I just recently had the experience of working with a few datasets that were quite sizeable to manage on my laptop. And while I found the challenges similar to those that many of you have already experienced, I did identify a few steps that make things a little easier. Of the most important are process and preparation. I found that the more I knew about what I was going to need to do, the smoother the general process was in each of the steps.
Most of the common challenges people are familiar with surround getting the data prepared for an analysis environment or tool. Usually common ETL tools are used to do this, but what if you are preparing data for the first time and you are not sure what that process is? Outlining your requirements for each step of the process is key in avoiding common pitfalls.
* What is the data?
* Size of the data?
* Is it compressed?
* What are the staging environment storage requirements?
* Tools for analysis?
* Preparing the data
* Moving it around.
* Putting it in production.
In my scenario, I had a single file of Web log data that was 47GB in file size. I knew that with a file this size, no matter what decisions I made or outlined, it was going to take some time to accomplish each stage given the hardware resources I had (the aforementioned laptop). I did not have enough disk space to extract it and load it into a database on my computer and I would expect the same issue with a lot of people when working with file sizes like this. So then next step was to rar the file, which took about an hour and SCP it over to a local server in my network. Using an SSH program, i was able to unrar the file and then connect to an Infobright command prompt and start to load the data into a staging table.

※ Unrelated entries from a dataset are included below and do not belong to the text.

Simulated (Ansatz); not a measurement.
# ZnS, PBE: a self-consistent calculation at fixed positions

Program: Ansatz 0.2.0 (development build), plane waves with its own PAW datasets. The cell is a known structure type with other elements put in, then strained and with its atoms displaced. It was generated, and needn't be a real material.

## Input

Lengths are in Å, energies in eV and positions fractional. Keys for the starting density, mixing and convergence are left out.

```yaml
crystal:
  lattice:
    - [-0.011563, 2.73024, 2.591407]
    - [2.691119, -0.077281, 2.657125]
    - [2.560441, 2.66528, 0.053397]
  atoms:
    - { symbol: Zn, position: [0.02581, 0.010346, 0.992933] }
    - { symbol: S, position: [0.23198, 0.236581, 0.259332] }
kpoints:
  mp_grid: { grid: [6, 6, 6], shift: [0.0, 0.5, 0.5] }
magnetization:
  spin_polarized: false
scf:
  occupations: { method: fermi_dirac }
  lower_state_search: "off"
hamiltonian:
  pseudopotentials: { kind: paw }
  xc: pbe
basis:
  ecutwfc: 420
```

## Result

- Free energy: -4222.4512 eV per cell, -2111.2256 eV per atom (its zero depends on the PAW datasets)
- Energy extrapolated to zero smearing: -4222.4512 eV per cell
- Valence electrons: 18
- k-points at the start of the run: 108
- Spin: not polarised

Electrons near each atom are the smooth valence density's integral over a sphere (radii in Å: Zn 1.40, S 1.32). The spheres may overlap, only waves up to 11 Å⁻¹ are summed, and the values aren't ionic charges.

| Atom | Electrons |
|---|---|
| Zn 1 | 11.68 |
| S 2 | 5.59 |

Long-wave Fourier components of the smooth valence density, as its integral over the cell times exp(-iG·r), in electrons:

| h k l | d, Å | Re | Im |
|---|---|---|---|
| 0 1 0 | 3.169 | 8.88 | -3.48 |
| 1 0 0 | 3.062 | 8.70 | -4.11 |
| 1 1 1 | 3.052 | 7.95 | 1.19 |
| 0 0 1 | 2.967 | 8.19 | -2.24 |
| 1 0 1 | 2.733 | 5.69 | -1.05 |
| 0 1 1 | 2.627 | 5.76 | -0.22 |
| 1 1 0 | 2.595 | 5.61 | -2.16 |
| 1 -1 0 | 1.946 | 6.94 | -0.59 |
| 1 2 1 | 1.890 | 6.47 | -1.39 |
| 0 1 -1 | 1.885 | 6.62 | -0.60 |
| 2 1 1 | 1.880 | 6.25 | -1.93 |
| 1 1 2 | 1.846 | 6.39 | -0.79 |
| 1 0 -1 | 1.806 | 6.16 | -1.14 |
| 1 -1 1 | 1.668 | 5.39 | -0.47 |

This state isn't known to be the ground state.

It ultimately was 157 million records. Where I ran into problems were with the format of the line terminators of the file. Because it came from a Windows machine and I moved it down and rarred it onto a Linux box, the line terminators were different, but I did not find that out until 30 minutes into the first load data exercise. I made the correction and then 38 minutes later, I had a count of 157 million records...... Something to note, I did use the reject file parameters for the data load and was actually surprised that it encountered no data errors during the load.
Now I was able to use Toad and take a look at the actual data and sample it accordingly. This allowed me to decide what data points I could optimize and what points were important. I had to look into making this data more optimal for the analysis environment so it could be queried in a timely fashion. I made a few DDL changes with the table structure and was able to test the response time to my satisfaction.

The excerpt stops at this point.